As with any of my repairs and mods,  they are for entertainment purposes only, and are not to be used as a step by step guide.  Hopefully they will give you some insight on doing them yourself, but their are already tons of great step by step guides out there.  Proceed at your own risk.

One row of vertical lines, and one the almost unfixable, horizontal dead pixel lines.
Repair #1 - Fixing dead pixels

This is a fairly easy fix.  Remember back a couple of repairs ago to my Virtual Boy repair, the problem is essentially the same.  Flex cable comes unglued from the screen, you have to reattach the cable, only this time you are not going to put this in the oven for a couple of minutes.  This time you age going to take a your hot soldering iron and rub it on the flex cable closest to the bottom of the screen.  I know, it sounds crazy, but it works... Most of the time.  While with most of the lines, this technique will work, but not always.  I was unable to get the dead pixel rows to come back to life on Ryan's DMG, but had great luck on my second one I repaired.  Watch this video to get a better grasp on the technique for the repair, and after you watch that, I will talk about the dreaded horizontal dead pixel line.
Now that you a master at repairing vertical lines, let us talk briefly on how to remove those dreaded horizontal lines... You don't.  It is not that the problem is unfix-able, it is that the problem is extremely difficult to fix without causing more problems.  The LCD screen of the DMG has two flex cables attached to it, one to control the X axis and the other to control the Y.  The flex cable that is attached to the bottom of the screen is made out of a heat resistant material that you can heat up to reactivate the glue.  The flex cable that is attached to the right side of the screen is; 1)  Attached to the back of the screen, making it very difficult to get to in the first place.  2)  It is made from the flimsiest material ever.  It melts, it tears, and messing with it will more than likely cause more problems.
This screen is fucked.
I picked up a second Game Boy at a thrift shop for $5, and experimented on the screen, because its only problem was the screen.  The unit itself was in great shape, so I figured I would have more luck fixing a clean specimen.  I tried clamping the cable with large paper clamps and running a soldering iron across the top of the glass to heat it up from underneath the cable, nothing.  I tried clamping two pieces of glass and sandwiching the LCD screen with mat board shims to put pressure on the cable, and then running a heat gun on the screen to get all the glue reactivated, and all I accomplished was melting the shit out of the plastic bezel around the screen.  So far, I had not made anything worse, but was a far cry away from fixing anything.  In one last attempt to fix all of the horizontal scan lines, I tried running the hot soldering iron across the connecting surface of the LCD screen.  Big mistake.  As I stated before, this cable melts, so you have to keep the soldering iron in motion so as not to melt a hole through the cable.  I never got any of the dead lines to comeback, and eventually slipped, and melted a hole through the cable.  I emailed Nonfinite from nonelectronics.com (a great place to get stuff for your builds) and asked him if he has had any luck fixing them, and he had the same problems.  My next try is going to be putting the whole top board into the oven, and letting it cook for a couple of minutes, but for now I will file that problem as unfix-able.

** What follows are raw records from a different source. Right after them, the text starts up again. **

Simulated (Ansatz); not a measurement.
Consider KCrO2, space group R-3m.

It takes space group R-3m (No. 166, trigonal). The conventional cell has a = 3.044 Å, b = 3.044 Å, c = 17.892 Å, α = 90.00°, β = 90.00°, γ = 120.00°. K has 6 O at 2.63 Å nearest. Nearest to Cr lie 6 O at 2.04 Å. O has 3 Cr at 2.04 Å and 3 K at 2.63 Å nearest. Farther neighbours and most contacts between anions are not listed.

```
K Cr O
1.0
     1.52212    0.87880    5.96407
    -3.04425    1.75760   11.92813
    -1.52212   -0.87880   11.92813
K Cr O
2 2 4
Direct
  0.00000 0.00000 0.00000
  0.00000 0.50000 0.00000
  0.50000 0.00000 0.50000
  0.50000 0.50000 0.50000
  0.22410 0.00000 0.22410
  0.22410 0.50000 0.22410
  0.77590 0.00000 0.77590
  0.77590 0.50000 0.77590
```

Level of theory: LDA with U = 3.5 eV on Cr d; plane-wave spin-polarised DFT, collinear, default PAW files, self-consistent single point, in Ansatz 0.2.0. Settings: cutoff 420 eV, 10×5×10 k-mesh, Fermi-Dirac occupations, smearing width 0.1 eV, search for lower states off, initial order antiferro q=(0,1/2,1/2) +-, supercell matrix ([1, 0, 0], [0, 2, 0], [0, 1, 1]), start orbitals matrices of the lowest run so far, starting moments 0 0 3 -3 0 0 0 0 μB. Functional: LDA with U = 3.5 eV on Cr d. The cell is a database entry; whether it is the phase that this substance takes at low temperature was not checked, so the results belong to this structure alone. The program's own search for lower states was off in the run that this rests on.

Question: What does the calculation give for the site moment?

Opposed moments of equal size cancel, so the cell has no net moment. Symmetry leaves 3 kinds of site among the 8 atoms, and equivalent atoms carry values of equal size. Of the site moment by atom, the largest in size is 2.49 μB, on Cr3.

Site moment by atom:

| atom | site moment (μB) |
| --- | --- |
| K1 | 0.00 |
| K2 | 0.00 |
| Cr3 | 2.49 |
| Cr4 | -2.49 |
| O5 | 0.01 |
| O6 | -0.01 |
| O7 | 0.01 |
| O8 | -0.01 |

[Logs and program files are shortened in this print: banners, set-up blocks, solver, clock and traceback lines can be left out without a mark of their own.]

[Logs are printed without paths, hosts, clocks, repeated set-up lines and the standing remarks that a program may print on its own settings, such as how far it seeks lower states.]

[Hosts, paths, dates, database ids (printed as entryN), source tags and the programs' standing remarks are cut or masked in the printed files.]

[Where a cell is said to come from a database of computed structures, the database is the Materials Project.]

Repair #2 - Intermittent Power

There are a number of reasons why your DMG wont stay on, but the easiest one, and the most common one is to clean the battery contacts.  After years of abuse, and batteries being left in the system to corrode, you simply wont get a good contact, causing your DMG to do some weird things.  Really you should clean your DMG from top to bottom before doing any mods or repairs, you can save yourself a lot of trouble that way. Use cotton swabs and rubbing alcohol to clean contacts, buttons, the case, pads, and then wipe them dry with a clean cloth.  Anything that needs heavier cleaning like the battery terminals, can be cleaned with tougher solvents, but be careful not to get it all over the DMG, or yourself.  Good DMG hygiene will prevent a lot of problems too, like load errors, or static in your headphones.  Now it is on to the builds.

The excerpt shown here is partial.